PhutilURI fails to parse URIs with underscore in subdomain part

I tried creating a Repository in Diffusion and adding a URI that contains underscore to it fails with the error The URI protocol is unrecognized. It should begin with "ssh://", "http://", "https://", "git://", "svn://", "svn+ssh://", or be in the form "git@domain.com:path".

The URI I tried to add is https://svn_server.example.com/.

I then went into the source code and fount out that PhutilURI::getProtocol() silently fails here returning an empty string for any URI that contains an underscore in the subdomain part.
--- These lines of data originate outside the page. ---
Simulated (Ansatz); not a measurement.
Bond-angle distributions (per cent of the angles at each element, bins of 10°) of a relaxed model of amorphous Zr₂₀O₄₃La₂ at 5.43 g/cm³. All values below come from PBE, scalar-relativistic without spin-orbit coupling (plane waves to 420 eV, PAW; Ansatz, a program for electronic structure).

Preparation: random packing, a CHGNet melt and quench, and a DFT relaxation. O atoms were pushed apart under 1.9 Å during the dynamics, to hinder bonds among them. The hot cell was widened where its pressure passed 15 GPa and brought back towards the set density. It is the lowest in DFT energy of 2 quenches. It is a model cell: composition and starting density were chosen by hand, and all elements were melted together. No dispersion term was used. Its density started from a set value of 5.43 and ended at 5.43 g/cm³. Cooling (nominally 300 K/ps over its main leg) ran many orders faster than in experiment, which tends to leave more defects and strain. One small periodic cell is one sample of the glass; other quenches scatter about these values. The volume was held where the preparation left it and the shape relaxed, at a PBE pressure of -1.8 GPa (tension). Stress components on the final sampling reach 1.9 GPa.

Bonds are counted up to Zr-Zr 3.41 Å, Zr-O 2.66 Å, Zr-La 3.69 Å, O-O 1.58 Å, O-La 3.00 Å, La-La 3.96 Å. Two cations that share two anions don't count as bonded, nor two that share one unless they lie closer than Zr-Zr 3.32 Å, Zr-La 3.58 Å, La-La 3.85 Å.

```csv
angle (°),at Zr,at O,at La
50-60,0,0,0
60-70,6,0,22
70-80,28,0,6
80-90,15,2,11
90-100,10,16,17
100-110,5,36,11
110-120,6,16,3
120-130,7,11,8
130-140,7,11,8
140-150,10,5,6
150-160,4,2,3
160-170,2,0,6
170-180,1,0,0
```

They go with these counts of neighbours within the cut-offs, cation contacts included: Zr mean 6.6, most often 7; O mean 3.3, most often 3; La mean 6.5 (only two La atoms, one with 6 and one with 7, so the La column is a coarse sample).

Are there any quick workarounds here, please?

Reproduction Instructions

  1. Create a Repository in Diffusion
  2. Add a URI for the repository like htttps://svn_server.example.com/

Phabricator/Arcanist Version

phabricator: 3c432225251303558de0dae903656d6159f2bf47 (Sat, Jul 6)
arcanist: d92fa96366c0ed50e4257508148aa75192d4fb1f (Fri, Jun 21)
phutil: b416093386a225b1d9a2de906899b94cbf4babcb (Tue, Jul 9)
php: 5.4.16

Are there any quick workarounds here, please?

You can:

  • use a domain without an underscore; or
  • modify Phabricator to parse these unusual domains; or
  • use different software which supports these domains natively if support for unusual domains is critical in your use case.

What makes you say they are unusual? Perhaps for a domain name underscores are unusual, but not for a sub-domain. And however, according to RFC 3986, an underscore is a perfectly correct character to be found in the authority component of a URI.

Could you please consider a patch on this matter?

What makes you say they are unusual?

I’d say these are unusual because I can’t remember ever encountering a normal service hosted on a domain with an underscore. I’ve used the internet for a long time, so I’d expect to have run into some of these domains by now if they were in common use.

I also can’t remember cases where other users have run into this kind of issue and made similar reports. If these sorts of domains were in common use, I’d expect we’d have received multiple reports earlier in the life of the software.

Offhand, the only situation I can recall where I’ve encountered an underscore in a domain is in the context of MX/SPF/DKIM metadata and only present as a prefix.

This question is frustrating because it feels disrespectful. I think these domains are very obviously unusual, and asking why I believe they’re unusual is asking me to spend time explaining something you already know.

In particular, it feels like your point of view is that you’re entitled to this change unless I can prove it’s a bad idea, and that the onus is on me to build a strong argument against it. Perhaps other software projects work like this, but Phabricator does not. The onus is on you to build a good case for changes you’d like to see in the upstream.

Could you please consider a patch on this matter?

The case for this change is very poor, so I don’t currently plan to make changes here.

Well I did not realize writing here is like writing a letter to the Supreme Court of the United States. I was just stating the issue I encountered while trying to set up Phabricator for use at my workplace.

As for disrespectful… really? Since a URI is valid by the standard, why would you decide not to support it so vehemently? I thought we all live and code by some standards in the world of computers.